Skip to main content

Has TTIP Run Out of Gas? How to Refuel and Kickstart It

Print PagePrint Page


Date: 
Thursday, November 6, 2014 -
5:00pm to 6:30pm
Location: 
Rayburn House Office Building, 45 Independence Avenue Southwest, B-318, Washington, DC

Last week, the Georgetown Center for Business and Public Policy hosted a timely and lively Georgetown on the Hill panel discussion on the status of and prospects for the Transatlantic Trade and Investment Partnership. Announced in June 2013 with presidential fanfare and exceptionally far-reaching goals, the agreement, which Prime Minister Cameron called the "most important trade pact of all time," has stalled over a number of issues, some of which are well-entrenched in EU-US commercial practice.

Issues such as the protection of foreign investment, data flow, geographic indicators, and trade in services including cultural and maritime services, are among the issues holding up the talks. One of the most ambitious goals, building "regulatory compatibility," has stalled on the United States' refusal to include financial services in the talks. TTIP was intended to be negotiated quickly, "on one tank of gas," but these many issues impede progress. TTIP leaders seem to have lost sight of the partnership's broad strategic purposes and economic benefits.

Georgetown's J. Bradford Jensen and Robert Vastine gave welcoming and introductory remarks. The featured panelists were Tim Bennett, Director General/CEO, Trans-Atlantic Business Council; Linda Dempsey, Vice President, International Economic Affairs, National Association of Manufacturers; Kathryn Hauser, Managing Partner, Policy Connections International; and Charles S. Levy, Partner, Cassidy Levy Kent.

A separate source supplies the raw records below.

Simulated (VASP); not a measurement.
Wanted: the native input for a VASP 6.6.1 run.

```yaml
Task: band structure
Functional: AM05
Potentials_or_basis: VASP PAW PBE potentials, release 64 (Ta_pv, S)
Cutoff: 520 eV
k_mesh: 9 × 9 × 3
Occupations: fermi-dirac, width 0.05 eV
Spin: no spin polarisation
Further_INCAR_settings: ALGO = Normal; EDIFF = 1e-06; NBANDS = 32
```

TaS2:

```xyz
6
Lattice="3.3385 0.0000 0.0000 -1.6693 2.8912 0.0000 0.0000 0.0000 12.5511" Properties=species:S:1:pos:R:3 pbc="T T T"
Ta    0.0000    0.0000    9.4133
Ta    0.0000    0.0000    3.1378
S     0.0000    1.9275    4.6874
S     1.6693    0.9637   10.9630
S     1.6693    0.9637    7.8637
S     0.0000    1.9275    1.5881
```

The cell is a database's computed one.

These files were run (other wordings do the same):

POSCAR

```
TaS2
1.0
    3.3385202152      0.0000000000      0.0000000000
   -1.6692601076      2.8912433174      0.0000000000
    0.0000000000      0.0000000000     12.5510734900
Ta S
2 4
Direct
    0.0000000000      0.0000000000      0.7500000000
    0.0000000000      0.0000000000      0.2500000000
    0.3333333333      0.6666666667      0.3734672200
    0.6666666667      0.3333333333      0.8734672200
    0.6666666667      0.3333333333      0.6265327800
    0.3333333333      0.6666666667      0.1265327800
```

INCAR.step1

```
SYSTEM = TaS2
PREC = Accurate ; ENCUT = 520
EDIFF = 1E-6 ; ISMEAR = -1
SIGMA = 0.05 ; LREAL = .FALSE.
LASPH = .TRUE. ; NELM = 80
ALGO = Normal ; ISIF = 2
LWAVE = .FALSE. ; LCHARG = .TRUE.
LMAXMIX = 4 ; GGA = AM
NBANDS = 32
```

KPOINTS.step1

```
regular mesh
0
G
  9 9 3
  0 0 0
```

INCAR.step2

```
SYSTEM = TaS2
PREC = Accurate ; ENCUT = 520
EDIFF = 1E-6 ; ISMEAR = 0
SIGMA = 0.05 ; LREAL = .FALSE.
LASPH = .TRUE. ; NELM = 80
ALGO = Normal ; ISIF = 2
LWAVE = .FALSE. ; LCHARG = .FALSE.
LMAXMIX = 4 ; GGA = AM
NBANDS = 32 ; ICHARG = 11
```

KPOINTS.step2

The panelists in turn from their various industry and policy perspectives acknowledged the issues and answered the question, "How can TTIP be restarted?" They offered promising ideas and called for new thinking on the issues and new ways for the private sector – both business and civil society – to interact with the negotiators. Among the key points made by the panelists:

  • Both sides approached the negotiation as they have approached other FTA negotiations (e.g. US-Peru, EU-Korea) – even though this was a negotiation between equals.
  • In doing so, both sides have lost sight of the opportunity TTIP presents to set the global rules for 21st century issues like data flows and regulatory accommodation.
  • The imperative for growth on both sides of the Atlantic is still there, though perhaps more so for Europe. TTIP does provide potential for growth and jobs.
  • The stakes are very high – as is the urgency. The US and EU still account for close to half of the world GDP, though our share is decreasing over time and, with it, our ability to influence other major countries’ commercial practices.

The event was also covered in two media outlets on November 7: Politico, Morning Trade, "TTIP Deal by this Time Next Year?," and Bloomberg BNA (subscription only) "China's Role in Trade Agreements Dominates APEC Sideline Discussions."